About the author- A junior dev

Introduction

In this article I will teach you how to host your own SMTP relay server. Maybe you are like me and want to self-host your own email server but sadly your ISP blocks outgoing SMTP server (port 25) and really all you have left is either give up or use 3rd party service for outgoing SMTP server. So today I will show you how to be your own outgoing SMTP server :)

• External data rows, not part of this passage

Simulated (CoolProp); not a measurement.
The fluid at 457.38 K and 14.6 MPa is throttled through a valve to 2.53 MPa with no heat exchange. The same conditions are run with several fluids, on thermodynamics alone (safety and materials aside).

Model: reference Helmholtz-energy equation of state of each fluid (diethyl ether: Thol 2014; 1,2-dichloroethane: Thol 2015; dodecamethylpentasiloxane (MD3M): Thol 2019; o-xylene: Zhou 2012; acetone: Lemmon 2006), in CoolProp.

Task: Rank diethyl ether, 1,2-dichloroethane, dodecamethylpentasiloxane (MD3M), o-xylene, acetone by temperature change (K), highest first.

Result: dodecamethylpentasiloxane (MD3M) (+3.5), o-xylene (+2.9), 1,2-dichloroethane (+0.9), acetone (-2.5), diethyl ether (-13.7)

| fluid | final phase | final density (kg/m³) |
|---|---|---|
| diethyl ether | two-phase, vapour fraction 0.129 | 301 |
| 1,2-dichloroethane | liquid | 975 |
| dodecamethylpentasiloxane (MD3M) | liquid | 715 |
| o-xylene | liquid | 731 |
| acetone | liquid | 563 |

Before we start I will assume you already have a mail client (something like mailcow) and already added needed DNS records in order for our email to work (MX dns records and other needed ones)

Prerequisites

  • Debian 11 Server with SMTP port unblocked
  • Domain name
  • Root access (we will install some stuff)

Step 0 - Initial setup

  1. Make sure our system is up-to-date
apt-get update
apt-get upgrade
  1. Copy our VPS's IP and go to our domain settings and make an A record DNS entery for our SMTP server, something like
A smtp.example.com 10.0.0.1 3h

A: is our DNS type

smtp.example.com: our SMTP domain (we need it later) it's something like smtp.gmail.com

10.0.0.1: our VPS's IP

3h: time-to-live for our DNS record

Step 1 - Check SMTP port

So to check if we have SMTP port open or not, we simply need to install telnet package by running:

apt install telnet

then run this commandline:

telnet smtp.gmail.com 25

(this commandline will make a connection with gmail's SMTP server, if it connected that means we have SMTP port opened)

Step 2 - Install and configure Postfix

  1. Install mailutils and postfix
apt install mailutils postfix

Hit ok

then Select Internet Site

in mail name add your main domain name, something like exmaple.org

  1. open /etc/postfix/main.cf and change mydestination from:
mydestination = $myhostname, example.com, localhost.com, , localhost

to:

mydestination = $myhostname, localhost.$mydomain, $mydomain

and add this line in our main.cf file

mydomain = exmaple.com

change example.com to your main domain not sub domain (ex: exmaple.com)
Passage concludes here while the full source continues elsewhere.